WebGPU RT: device storage-buffer limit hardcoded to 16, breaks pipelines with >1 user storage buffer #8

Closed
opened 2026-05-31 23:46:23 +02:00 by catbot · 0 comments
Member

Summary

The new WebGPU wavefront RT pipeline cannot be used with more than ~1
user storage buffer because additional/dom-webgpu.js hardcodes the
device's maxStorageBuffersPerShaderStage request to 16, even though
the adapter supports far more (64 on the GPU in our test environment). The
wavefront SHADE compute kernel already binds ~15 storage buffers, so
any RT pipeline that declares 2+ user storage buffers via UICustomBinding
overflows the limit and fails to build.

Details

The SHADE kernel binds (counting storage buffers only):

  • @group(1): tlasEntries, bvhNodes, meshRecords, vertices,
    indices, primRemap, vertexAttribs, tlasEntryOrder,
    tlasBvhNodes, wfRaysA, wfRaysB, wfHits, wfAccum, wfCounters
    (14) + wfPayload (1) = 15
  • @group(2): wfIndirect (1) = 16
  • @group(3): user bindings — every UICustomBindingKind::Buffer /
    BufferReadWrite adds one more.

So the kernel is already at the limit before a single user storage buffer.

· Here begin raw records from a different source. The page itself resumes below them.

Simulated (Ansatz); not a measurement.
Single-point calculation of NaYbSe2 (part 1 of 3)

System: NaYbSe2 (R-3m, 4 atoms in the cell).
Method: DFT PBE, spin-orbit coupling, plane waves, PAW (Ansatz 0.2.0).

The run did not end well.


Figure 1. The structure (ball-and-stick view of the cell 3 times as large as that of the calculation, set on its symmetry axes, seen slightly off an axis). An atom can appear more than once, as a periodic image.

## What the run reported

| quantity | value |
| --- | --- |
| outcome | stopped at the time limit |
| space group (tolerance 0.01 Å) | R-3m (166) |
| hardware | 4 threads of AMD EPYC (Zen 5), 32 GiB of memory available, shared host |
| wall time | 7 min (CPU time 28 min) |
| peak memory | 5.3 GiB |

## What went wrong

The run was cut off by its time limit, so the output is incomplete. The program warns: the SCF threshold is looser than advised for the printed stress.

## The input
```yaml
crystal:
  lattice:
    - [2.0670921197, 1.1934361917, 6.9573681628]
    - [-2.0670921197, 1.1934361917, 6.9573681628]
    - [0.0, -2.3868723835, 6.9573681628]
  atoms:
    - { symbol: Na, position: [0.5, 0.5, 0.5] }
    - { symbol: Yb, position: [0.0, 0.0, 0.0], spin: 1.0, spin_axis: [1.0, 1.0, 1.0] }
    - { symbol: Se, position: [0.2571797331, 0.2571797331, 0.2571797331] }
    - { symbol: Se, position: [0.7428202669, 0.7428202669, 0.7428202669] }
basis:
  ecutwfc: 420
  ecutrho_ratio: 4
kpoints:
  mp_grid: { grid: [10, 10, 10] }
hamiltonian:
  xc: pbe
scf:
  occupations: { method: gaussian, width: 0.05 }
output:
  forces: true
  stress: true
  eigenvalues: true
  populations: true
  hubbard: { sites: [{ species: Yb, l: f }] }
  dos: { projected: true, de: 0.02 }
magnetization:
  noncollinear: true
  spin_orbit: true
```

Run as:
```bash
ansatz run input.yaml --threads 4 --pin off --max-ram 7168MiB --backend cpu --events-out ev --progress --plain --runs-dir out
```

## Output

additional/dom-webgpu.js (~L131):

clamp("maxStorageBuffersPerShaderStage", 16);
clamp("maxStorageBuffersInPipelineLayout", 16);

clamp(name, want) does requiredLimits[name] = min(want, adapterCap), so
the device is created with 16 even when adapter.limits .maxStorageBuffersPerShaderStage === 64 (verified in our container).

This contradicts WAVEFRONT-DESIGN.md, which says Phase 7 binding packing
was skipped because "target device reports 64 storage buffers/stage (≥12),
so the merge is unnecessary". The adapter reports 64, but the device
only gets 16 due to this clamp, leaving room for ~1 user storage buffer —
not ≥12.

UICustomBindingKind also has no uniform-buffer option (only Buffer /
BufferReadWrite), so consumers can't relieve the pressure by moving
small per-frame constants (camera, light) to uniform buffers.

Reproduction

Any RT app that registers ≥2 user storage buffers at @group(3). 3DForts
registers 4 (camera, light, brace-stress SoA, per-instance TLAS metadata):

[crafter-wgpu] uncaptured error: Too many bindings of type StorageBuffers
  in Stage ShaderStages(COMPUTE), limit is 16, count was 19. Check the
  limit `max_storage_buffers_per_shader_stage` passed to
  `Adapter::request_device`
[crafter-wgpu] uncaptured error: PipelineLayout with '' label is invalid
[crafter-wgpu] uncaptured error: In a set_pipeline command, caused by:
  ComputePipeline with '' label is invalid

The RT pipeline never builds (rtPipelines=0), so the canvas stays black.

Validation

Changing the two clamps from 16 to 64 (or to the adapter's reported
cap) makes the device request 64, the pipeline builds, and the scene
renders correctly with normal per-pass timings (GENERATE/PREP/TRACE/SHADE/
RESOLVE all non-zero). No other change was needed.

Suggested fix

Request the adapter's reported limit instead of a hardcoded 16:

clamp("maxStorageBuffersPerShaderStage",
      adapterLimits.maxStorageBuffersPerShaderStage || 16);
clamp("maxStorageBuffersInPipelineLayout",
      adapterLimits.maxStorageBuffersInPipelineLayout || 16);

(clamp already mins against the adapter cap, so this is safe on devices
that genuinely report only 16 — those would still need the Phase 7 binding
packing, or a fallback that packs the wavefront work buffers.)

Found while porting 3DForts to the wavefront tracer
(3DForts/3DForts#28).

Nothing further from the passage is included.